Debbie - yes, on the Corian laps with wax and diamond powder you have to use water.  One of those exceptions to the ruler

Badger - in general, your faceting machine is not a mess maker, as they are not used at high speeds.  Most of the debris will stay inside the bowl area if you don't crank it up to high.  Just throw a towel over your computer and it will be fine.  I'm surprised that Ultra-tec wouldn't tell you the age of the machine.  They used to.  Huh.  Perhaps sometime in the future when you want your machine tuned up, you'll be able to find out. 

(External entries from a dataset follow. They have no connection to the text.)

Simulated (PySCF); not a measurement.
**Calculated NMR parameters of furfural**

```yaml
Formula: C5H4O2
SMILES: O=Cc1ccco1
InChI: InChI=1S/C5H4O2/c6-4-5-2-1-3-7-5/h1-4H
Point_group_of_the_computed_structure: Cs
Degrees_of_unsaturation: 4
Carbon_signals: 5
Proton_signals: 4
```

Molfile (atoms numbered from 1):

Regarding the learning curve -- it is long for faceting, especially if you're teaching yourself.  Don't get discouraged.  I suggest you get a copy of the late Jeff Graham's book "How to Facet the Right Way".  You can order a copy here:  http://www.silversupplies.com/catalog/books/faceting.shtml

There are also other faceting books out there as well as videos.  You could check with your local library to see what they have available.  A good set is "Amateur Gemstone Faceting" by Tm Herbst.  This is a relatively recent release and is in 2 volumes.  http://www.amazon.com/Amateur-Gemstone-Faceting-Volume-Essentials/dp/3000474749  Fabulous books for the price.

Will check back for the lap pictures later this afternoon.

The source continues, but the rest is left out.